By Thomas K. Robbins
On Aug. 15, 1922, (journalist) Ida Tarbell knocks at a door on Main Street in Allentown and is presented with an extraordinary gentleman named Charles Robbins Hutchinson.
She describes the feeling of meeting him as “… same kind of feeling I have when looking for china … see a real Windsor … or an employer that I know realizes what human beings are … real things. I had found one, Charles Hutchinson, 25 years a store keeper in Freehold (Allentown), 29 years insurance and land office work.”
Hutchinson spent decades documenting the histories and land transactions of the families of Allentown, and of Monmouth and Mercer counties, including Hutchinson, Forman, Robbins, Adams, Allen, Pearson, Tindall, Steward, Rogers, Coward, Darby, Imlay and others.
When Tarbell met Hutchinson at his house in 1922, she was impressed with the volume of work he had displayed in his bookcases and noted that other volumes were located in Trenton.
She describes his writing, “Through all this time he had been gathering information about Monmouth – its history and its settlers, putting it down in ledgers in a hand so precise and neat that it was like copper-plate – not an erasure, not a blot, not a crooked or hasty letter. Almost perfect type.”

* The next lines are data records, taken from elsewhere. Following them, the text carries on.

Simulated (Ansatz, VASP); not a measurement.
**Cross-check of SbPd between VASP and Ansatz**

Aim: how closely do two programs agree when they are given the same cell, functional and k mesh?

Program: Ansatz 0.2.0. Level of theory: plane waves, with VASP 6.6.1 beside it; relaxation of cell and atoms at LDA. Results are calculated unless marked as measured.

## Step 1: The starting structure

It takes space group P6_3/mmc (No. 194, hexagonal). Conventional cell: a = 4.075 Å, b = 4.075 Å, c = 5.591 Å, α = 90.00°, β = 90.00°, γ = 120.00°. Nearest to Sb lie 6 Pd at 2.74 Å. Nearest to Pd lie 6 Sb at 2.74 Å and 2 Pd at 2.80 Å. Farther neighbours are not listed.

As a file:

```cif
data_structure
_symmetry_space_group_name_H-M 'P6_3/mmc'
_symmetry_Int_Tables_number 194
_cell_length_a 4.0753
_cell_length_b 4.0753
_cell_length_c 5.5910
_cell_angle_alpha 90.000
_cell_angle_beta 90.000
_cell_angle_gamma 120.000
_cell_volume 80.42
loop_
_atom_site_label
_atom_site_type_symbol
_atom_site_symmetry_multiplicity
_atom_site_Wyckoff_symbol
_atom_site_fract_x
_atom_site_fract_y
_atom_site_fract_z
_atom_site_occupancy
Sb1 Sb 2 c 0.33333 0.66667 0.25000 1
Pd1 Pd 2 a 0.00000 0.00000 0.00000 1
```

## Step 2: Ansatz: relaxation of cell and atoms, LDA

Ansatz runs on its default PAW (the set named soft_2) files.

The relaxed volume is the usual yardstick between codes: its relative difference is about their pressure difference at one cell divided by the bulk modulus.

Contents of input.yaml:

Charles R. Hutchinson was born on May 8, 1838, in Hamilton Square and died on Christmas Eve, Dec. 24, 1927, at the age of 89. He operated a general store in Allentown and then worked in the insurance business before retiring at the age of 76.
His business contacts helped him amass the information he used to painstakingly document the genealogies of families in Allentown, and in Mercer and Monmouth counties. This treasure trove of information could have been lost if not for his children finding his collection in a bureau in his garage when they were settling his estate.
With regard to the Robbins Burial Ground in Upper Freehold Township, Hutchinson writes in Book 2 (1912) about Daniel Robins, the first Robins settler to the area, purchasing 500 acres from John Reid: ” … This tract appears to have included the farms now or formerly of Amos Miller, Charles H. and Elwood C. Tantum, Miller Irons, Timothy Robbins, Horatio G. Mount, Joseph Vincent and Edward T. Combs. The hill on which the ‘Robbins Burying
Ground’ is located was also within its limits and near the southerly line.”
His work must have been his hobby and helped distract him from the challenges of daily life.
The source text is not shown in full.